Haikoo Khandor Blog - Bootstrap in Neural Networks for Heteroscedastic data in JAX

Motivation

Neural network traditionally give point estimates on the test data. These predictions could be either a guess or be completely wrong. A better approach would be to give a range or a band of predictions instead of one value. This band of predictions can help in making a decision. For example: If I were to predict the AQI measure for city A for tomorrow, an interval \(I\in[200,230]\) is better than a single number like \(195\).

%%capture
%matplotlib inline
from functools import partial
import matplotlib.pyplot as plt
import math
try:
    import optax
except ModuleNotFoundError:
    %pip install -qq optax
    import optax
import jax
import jax.numpy as jnp
from jax import jit
from jax.nn.initializers import glorot_normal
try:
    import flax
except ModuleNotFoundError:
    %pip install -qq flax
    import flax
import flax.linen as nn
from flax.training import train_state
import tensorflow_probability.substrates.jax as tfp
from typing import Any, Callable, Sequence
import optax

!pip install jaxopt
import jaxopt
import jax
import jax.numpy as jnp
import numpy as np
import tensorflow as tf
from tqdm import tqdm
import seaborn as sns
from flax.core import unfreeze
import random

Model architecture and loss function

A neural network model with activation function as RELU (Rectified Linear Unit) to introduce a degree of non-linearity. The loss function is the squared error loss. The architecture is defined by the user.

class load(nn.Module):
    features: list

    @nn.compact
    def __call__(self, X, deterministic, rate=0.03):
        for i, feature in enumerate(self.features):
            X = nn.Dense(feature, name=f"layer{i}")(X)
            if i != 0 and i != len(self.features) - 1:
                X = nn.relu(X)
                X = nn.Dropout(rate=rate, deterministic=deterministic)(X)
        return X

    def loss_fn(self, params, X, y, deterministic=False, key=jax.random.PRNGKey(0)):
        y_pred = self.apply(params, X, False, rngs={"dropout": key})
        loss = jnp.sum((y - y_pred)**2)/(2*X.shape[0])
        return loss

We use a Adam optimizer and use JAX to do the automatic gradient computation using “value_and_grad.” It takes a function and returns a function where the argument specified remains the same for subsequent calls. When the function is called again, further parameters can now be defined which helps increase the flexibility of the code whereas also helps fix particular set of parameters which the user wants should be same across all function calls.

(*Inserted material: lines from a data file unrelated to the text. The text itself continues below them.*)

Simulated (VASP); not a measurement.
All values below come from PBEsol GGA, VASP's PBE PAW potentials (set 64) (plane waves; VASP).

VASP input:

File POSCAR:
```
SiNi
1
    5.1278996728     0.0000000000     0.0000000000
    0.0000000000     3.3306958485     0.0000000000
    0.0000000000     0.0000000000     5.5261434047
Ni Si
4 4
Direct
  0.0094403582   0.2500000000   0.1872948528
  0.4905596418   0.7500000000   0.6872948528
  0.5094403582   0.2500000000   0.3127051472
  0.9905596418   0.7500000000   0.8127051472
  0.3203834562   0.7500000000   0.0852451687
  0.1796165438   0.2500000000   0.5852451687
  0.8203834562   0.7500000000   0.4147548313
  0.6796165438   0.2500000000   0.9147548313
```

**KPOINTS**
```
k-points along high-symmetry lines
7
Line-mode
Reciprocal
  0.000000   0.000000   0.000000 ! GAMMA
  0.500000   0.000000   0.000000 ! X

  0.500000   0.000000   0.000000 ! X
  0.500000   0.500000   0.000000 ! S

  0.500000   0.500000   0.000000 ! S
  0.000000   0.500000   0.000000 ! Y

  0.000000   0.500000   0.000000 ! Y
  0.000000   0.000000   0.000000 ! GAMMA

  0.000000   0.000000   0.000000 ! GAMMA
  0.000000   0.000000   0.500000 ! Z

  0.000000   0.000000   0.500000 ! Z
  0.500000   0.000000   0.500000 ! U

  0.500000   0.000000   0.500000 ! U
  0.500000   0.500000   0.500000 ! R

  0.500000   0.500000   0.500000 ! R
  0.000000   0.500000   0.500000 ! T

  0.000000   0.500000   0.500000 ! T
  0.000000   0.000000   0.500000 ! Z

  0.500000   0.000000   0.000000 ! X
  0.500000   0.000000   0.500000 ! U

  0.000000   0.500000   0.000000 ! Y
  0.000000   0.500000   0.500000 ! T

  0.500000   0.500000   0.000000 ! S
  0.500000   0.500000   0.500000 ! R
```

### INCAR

def fit(model, params, X, y, learning_rate=0.01, epochs=100, key=0, verbose=False):
    opt = optax.adam(learning_rate=learning_rate)
    opt_state = opt.init(params)

    loss_grad_fn = jax.jit(jax.value_and_grad(model.loss_fn))
    key = jax.random.PRNGKey(key)
    losses = []
    for i in range(epochs):
        key, _ = jax.random.split(key)
        loss_val, grads = loss_grad_fn(params, X, y, True)
        updates, opt_state = opt.update(grads, opt_state)
        params = optax.apply_updates(params, updates)
        losses.append(loss_val)
        if verbose and i % (epochs / 10) == 0:
            print('Loss step {}: '.format(i), loss_val)
    return params, jnp.array(losses)

In sin data, the noise added is multiplied with \(x\) whereas in hetero data, the noise is multiplied with \(x^2\). Since the noise is dependant on x, it becomes heteroscedastic data.

def data_sin(points=20, xrange=(-3, 3), std=0.3):
    xx = jnp.linspace(-1, 1, 1000).reshape(-1, 1)
    key = jax.random.PRNGKey(0)
    epsilons = jax.random.normal(key, shape=(3,)) * 0.02
    y_true = jnp.array([[x + 0.3 * jnp.sin(2 * jnp.pi * (x + epsilons[0])) +
                       0.3 * jnp.sin(4 * jnp.pi * (x + epsilons[1])) + epsilons[2]] for x in xx])
    yy = jnp.array([[x + 0.3 * jnp.sin(2 * jnp.pi * (x + epsilons[0])) + 0.3 * jnp.sin(4 *
                   jnp.pi * (x + epsilons[1])) + epsilons[2] + x*np.random.normal(0, std)] for x in xx])
    return xx.reshape(1000, 1), yy.reshape(1000, 1), y_true.reshape(1000, 1)


def data_hetero(points=20, xrange=(-3, 3), std=0.3):
    xx = jnp.linspace(-1, 1, 1000).reshape(-1, 1)
    key = jax.random.PRNGKey(0)
    y_true = jnp.array([[x*10*x] for x in xx])
    yy = jnp.array([[x*10*x + x*x*np.random.normal(0, std)] for x in xx])
    return xx.reshape(1000, 1), yy.reshape(1000, 1), y_true.reshape(1000, 1)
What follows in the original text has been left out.